RE-Juicing the Common Ground with Rowan Duczek
Service is a complex term because of its linguistic closeness to servitude, and can be a delight or a chore. I presume many of us will have experienced service by people who did not want to serve, the bored shop assistant or the arrogant waiter, and it is a demeaning experience. Good, enjoyable service has more in common with Play than with Duty. Play involves attention, focus and fun, while service linked to Duty can become stale and foster resentment.
Within the spiritual and New Age literature one finds terms like ‘being a World Server’ or an ‘Emissary of Light’ that sound very grandiose. For me, service is a quiet and most of all a natural activity that nourishes both, giver and receiver. I have a garden and Nature gives so generously if I put some effort in, and so it is with people and projects. Possibly, a healthy attitude to service entails that it is given without the secret desire for praise and acknowledgement.

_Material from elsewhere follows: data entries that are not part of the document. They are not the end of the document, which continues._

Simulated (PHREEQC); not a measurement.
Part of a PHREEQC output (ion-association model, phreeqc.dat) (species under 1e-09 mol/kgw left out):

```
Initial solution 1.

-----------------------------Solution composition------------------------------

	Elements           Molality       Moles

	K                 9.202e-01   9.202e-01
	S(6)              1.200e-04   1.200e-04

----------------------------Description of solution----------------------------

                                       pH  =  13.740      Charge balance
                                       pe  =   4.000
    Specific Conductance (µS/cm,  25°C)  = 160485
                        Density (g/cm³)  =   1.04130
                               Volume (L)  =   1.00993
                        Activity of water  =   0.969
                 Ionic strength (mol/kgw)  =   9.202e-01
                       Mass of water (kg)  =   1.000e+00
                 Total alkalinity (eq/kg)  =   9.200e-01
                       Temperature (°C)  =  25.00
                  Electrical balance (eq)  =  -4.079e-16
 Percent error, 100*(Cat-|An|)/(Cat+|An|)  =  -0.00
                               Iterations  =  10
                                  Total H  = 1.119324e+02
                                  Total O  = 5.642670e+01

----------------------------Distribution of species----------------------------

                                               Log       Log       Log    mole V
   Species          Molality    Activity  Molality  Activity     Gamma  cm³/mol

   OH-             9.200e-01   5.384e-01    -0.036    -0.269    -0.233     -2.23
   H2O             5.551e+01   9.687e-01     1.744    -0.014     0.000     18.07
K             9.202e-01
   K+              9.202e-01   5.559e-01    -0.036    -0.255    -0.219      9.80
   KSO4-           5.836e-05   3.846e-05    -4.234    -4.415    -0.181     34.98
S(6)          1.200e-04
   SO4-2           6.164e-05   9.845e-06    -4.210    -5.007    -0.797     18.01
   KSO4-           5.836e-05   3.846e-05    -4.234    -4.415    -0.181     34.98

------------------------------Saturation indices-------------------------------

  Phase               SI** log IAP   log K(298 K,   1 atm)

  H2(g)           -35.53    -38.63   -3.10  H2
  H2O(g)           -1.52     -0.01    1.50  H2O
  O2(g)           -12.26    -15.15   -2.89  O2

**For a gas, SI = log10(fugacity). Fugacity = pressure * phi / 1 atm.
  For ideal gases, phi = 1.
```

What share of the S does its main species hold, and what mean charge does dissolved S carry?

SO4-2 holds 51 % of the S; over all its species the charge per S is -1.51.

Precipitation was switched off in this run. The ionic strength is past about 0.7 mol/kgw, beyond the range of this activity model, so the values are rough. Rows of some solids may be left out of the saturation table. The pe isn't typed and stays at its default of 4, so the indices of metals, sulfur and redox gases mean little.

Some 50 years ago my mum – mother of 5 daughters – said in a grave voice, “A woman’s role is to serve” and my rebellious 14 year old self shot back, “I will NEVER serve!” Now, looking back, it seems that I have served my own little family all my life, as parents do. But I also create spaces to nourish myself. After the quick succession of her children leaving home, my mum needed years to get in touch again with her own needs and undoubted creative talents. Perhaps, service is ultimately a question of balance and proportion. It is helpful to ask oneself honestly, “Why am I doing this and what is my intention?” Once clear on these points, it bypasses the sense of ‘feeling used’ or any notion of self-aggrandisement
- Have you experienced positive, life-affirming service either as a giver or receiver?
- Were there times when service has felt like a chore, and why?
- How do you create spaces that nourish you?